Jeffro runs down his list of favorite concept albums, which is a pretty good excuse for me to go through some of mine. The order, of course, is chronological. I think.
Frank Sinatra, In the Wee Small Hours (1955)
There is, they say, a dark part of the soul where it’s always 4 AM. Frank knew this terrain as well as anyone, and his travel guide is at once informative and frightening. The cover art shows the man clearly not basking in his Chairman of the Board status: he’s alone on the streets of a city bigger and colder than he’d expected. “You lie awake and think about the girl / And never even think of counting sheep.” Been there, done entirely too much of that.
The Beach Boys, Pet Sounds (1966)
It’s not exactly clear whether this is intended purely as narrative, from beginning of love affair to the final breakup, or if it’s a metaphor for Brian Wilson’s undoing. Then again, Tony Asher did the lyrics, and he’s not saying. In the meantime, this is fearlessly beautiful stuff, though Capitol insisted that an actual hit single (this would be “Sloop John B”) be dropped in somewhere to insure some sales. They’ve sold me four copies so far.
The Moody Blues, Days of Future Passed (1967)
Just another day in the life of J. Random Everyman, provided Mr. Everyman has the London Festival Orchestra at his disposal. This sounded nothing like the original Moodies big-beat stuff like “Go Now,” leaving both fans and their record label perplexed, and the Graeme Edge spoken-word bits have that patented “oh, it’s so true” synthetic pathos, but the music is so gorgeous that I didn’t care then and I don’t care now. Besides, anything that closes with “Nights in White Satin” can’t be all bad.
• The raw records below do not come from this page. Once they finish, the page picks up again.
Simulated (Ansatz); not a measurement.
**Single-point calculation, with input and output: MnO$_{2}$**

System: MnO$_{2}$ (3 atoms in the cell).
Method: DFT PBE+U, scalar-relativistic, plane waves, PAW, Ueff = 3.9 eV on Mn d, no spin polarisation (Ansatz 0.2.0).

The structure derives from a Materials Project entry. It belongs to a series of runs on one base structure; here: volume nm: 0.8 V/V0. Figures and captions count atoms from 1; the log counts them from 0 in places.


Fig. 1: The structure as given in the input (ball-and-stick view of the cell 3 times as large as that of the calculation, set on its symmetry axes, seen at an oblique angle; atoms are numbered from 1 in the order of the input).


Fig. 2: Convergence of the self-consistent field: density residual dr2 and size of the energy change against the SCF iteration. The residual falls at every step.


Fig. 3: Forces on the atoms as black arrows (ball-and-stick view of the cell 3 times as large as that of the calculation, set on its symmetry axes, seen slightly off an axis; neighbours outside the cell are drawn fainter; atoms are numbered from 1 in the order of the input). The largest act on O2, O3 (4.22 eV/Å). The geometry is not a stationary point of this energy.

The Who, The Who Sell Out (1967)
It’s a pirate radio broadcast and a mockery of middle-class England, all in one. More to the point, it’s a fabulous collection of songs, and its failure to sell in vast quantities pushed Pete Townshend toward the notion that maybe he’d be better off writing more thematically-connected stuff instead of mere hit singles. In other words, were it not for Sell Out, you’d never have had Tommy or Quadrophenia.
Jethro Tull, Thick as a Brick (1972)
The LP version of this opens out into a full-size broadsheet newspaper, which is concept enough. But Ian Anderson has two more axes to grind: in his guise as Boy Poet Gerald “Little Milton” Bostock, he gets to rail about man’s inhumanity to man and all that good stuff, while on the musical level, Anderson is sending up all those prog albums with three or four songs by issuing an album with one song. Benefit was better from the purely-musical standpoint, and Aqualung did a better job of denouncing things, but TAAB is sui generis.
David Bowie, The Rise and Fall of Ziggy Stardust and the Spiders from Mars (1972)
Not even Major Tom dreamed this big: “There’s a starman waiting in the sky / He’s told us not to blow it / Cause he knows it’s all worthwhile.” One of the oldest stories ever to be told, and yet evergreen. How Bowie got from here to “Fame” is anybody’s guess.
Pink Floyd, The Dark Side of the Moon (1973)
Lyricist Roger Waters points to “the sun and the moon, the light and the dark, the good and the bad, the life force as opposed to the death force” as motivating themes, and any similarity to the scary downward spiral of original Floyd frontman Syd Barrett may or may not be coincidental. Besides, there is no dark side of the moon: as a matter of fact, it’s all dark. Says so right on the record.
Rick Wakeman, The Six Wives of Henry VIII (1973)
As concepts go, this is one of the most obvious: one track, one interpretation, for each of six women. I’ve always wondered if Wakeman had originally intended the pieces to be in chronological order; he does start with Catherine of Aragon, and he ends with Catherine Parr, but things are shuffled in between, and musically, it seems to flow better that way. “Jane Seymour” (third wife, fourth track) may be the best actual representation, its subdued grace very much like Jane herself.
The Alan Parsons Project, Eve (1979)
This earns its place, not because it’s one of the stronger Project albums it isn’t but because the line between frustration and misogyny is revealed herein to be rather more difficult to establish than you’d think, a premise you’re not likely to find explored elsewhere. Besides, Clare Torry, who sings lead on “Don’t Look Back” here, is the wondrous wordless voice on “The Great Gig in the Sky” on DSOTM, insuring Eve’s inclusion here.
Nine Inch Nails, Year Zero (2007)
“Zero,” in this case, equals 2022, at which time the former United States of America, having been repeatedly attacked by terrorists, is replaced with a theocracy with more or less absolute control over the populace. If this sounds even more abrasive than your standard Trent Reznor rants, well, wait ’til you see it on HBO.
In a pinch I could probably come up with ten or twenty more, but I figure sooner or later someone else will post a list for your dining and dancing pleasure.
Addendum: And by “someone else,” I mean Michele, the one person I really hoped would post a list. (And I would defend the inclusion of The Black Parade by My Chemical Romance, which has been getting some listening-post time around here.)